Steve Isom, a prominent businessman and city councilman from Cayce, SC, praised administration officials (especially the Comptroller) for pushing transparency, while dismissing higher education’s claims to help the economy with its runaway spending. Isom wants the State to help the manufacturing sector, rather than higher education, as the real way to stimulate job growth.

Timothy Moultrie, a high school history teacher, expressed his concern that K-12 schools are gaming the system, for example, commanding teachers to give no grades lower than 60 or 70% in order to increase student chances for scholarships. Thus students are admitted to college unprepared and even with life scholarships. The money invested in their education is wasted. Not until a businessman at the very end of the meeting made reference to this comment did anyone acknowledge Moultrie’s concerns.

Elizabeth Moffley, who was defeated in the Republican run-off for Superintendant of Education, called for efforts to improve South Carolina’s dismal high school graduation rate of 55%. Another man, speaking directly from the back of the room, said Spartanburg District 7 has already failed his five year-old.

One articulate critic of Columbia’s approach to higher education was Clemson spokeswoman, Cathy Sams, who expressed dismay that Columbia does not share the University’s view that higher ed is the engine of progress in the state. Instead, she said, when she and other representatives visit the capitol, they often feel as though they are regarded as the enemy. This caused Senator Chip Limehouse, chairman of the powerful Ways and Means Committee, to ask her if he had ever treated her badly, and when she demurred, he called on the audience to answer that question. No one responded, so he went on to take at least partial credit for all of the spending in higher education over the last 15 years.

Clemson was quite well represented at the meeting: besides its spokesperson, Cathy Sams, there was a mom there to testify that 100% of entering students get scholarship assistance. On the other hand, Lexington resident Talbert Black expressed concern about rising costs and his son’s ability to achieve his goal to work his way through Clemson. He said his son had joined the Army Reserve to help earn money for college.

There was also a student spokesman from Clemson who hyped the University’s efforts to eliminate wasteful programs in order to focus attention and resources on those that were the most promising. He called it improving the quality of education. A second student government president from the College of Charleston complained that the governor never visited the campus and had never met with him. Sanford got a chuckle from the crowd when he responded that he had visited the Charleston campus frequently and regretted he’d never bumped into the student president.
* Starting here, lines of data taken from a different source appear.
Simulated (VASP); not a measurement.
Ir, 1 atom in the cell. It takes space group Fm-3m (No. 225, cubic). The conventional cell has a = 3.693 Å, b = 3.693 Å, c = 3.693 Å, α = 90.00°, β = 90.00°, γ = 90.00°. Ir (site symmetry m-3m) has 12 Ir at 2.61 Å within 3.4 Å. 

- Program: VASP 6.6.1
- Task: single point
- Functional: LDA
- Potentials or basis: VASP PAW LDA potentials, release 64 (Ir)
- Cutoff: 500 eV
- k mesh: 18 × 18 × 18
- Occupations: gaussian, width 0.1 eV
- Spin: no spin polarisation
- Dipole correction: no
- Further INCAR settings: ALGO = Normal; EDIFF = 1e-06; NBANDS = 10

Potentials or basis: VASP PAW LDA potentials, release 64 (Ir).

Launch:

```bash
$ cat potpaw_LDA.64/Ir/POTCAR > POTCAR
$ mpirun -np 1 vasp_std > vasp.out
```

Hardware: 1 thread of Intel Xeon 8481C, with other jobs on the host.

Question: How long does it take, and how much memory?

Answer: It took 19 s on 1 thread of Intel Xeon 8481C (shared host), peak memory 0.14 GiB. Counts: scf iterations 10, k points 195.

At the end of the program, college presidents in attendance were asked by the governor to address themselves to one thing that is or could be improving higher education – here are the responses from each institution in attendance:

Comments from College Presidents

Francis Marion – all 34 institutions are talking about sharing resources and cost-savings and the problem of parity, that is, the factually-based complaint from newer institutions that they are funded more poorly than older ones;

Coastal Carolina – there is a problem when money is raised by the local community for Coastal Carolina, as Horry County does with its 1% dedicated sales tax, but it takes 18 months to get approval to spend the funds;

The Citadel – is concerned that the old social contract between government and higher education has dissolved and a new one needs to take its place with the business community included;

Midlands Tech – Don’t cut off access to higher education for our students;

College of Charleston – Divisions are cost-saving and reporting them to the Board of Trustees;

Horry Technical College – Five layers of approval for projects is too many.

In Conclusion

The largest universities, Clemson and USC, came loaded for bear and in no mood to talk about cost-cutting strategies. They defended their tuition and spending priorities and argued with the governor about whether state scholarships should count as part of the per capital cost of educating students (if I understood the argument). According to university spokesmen, the governor is counting scholarship money twice in figuring costs. Two of the college presidents addressed cost cutting but no one of them mentioned the huge budget shortfall or proposed any strategies to deal with it.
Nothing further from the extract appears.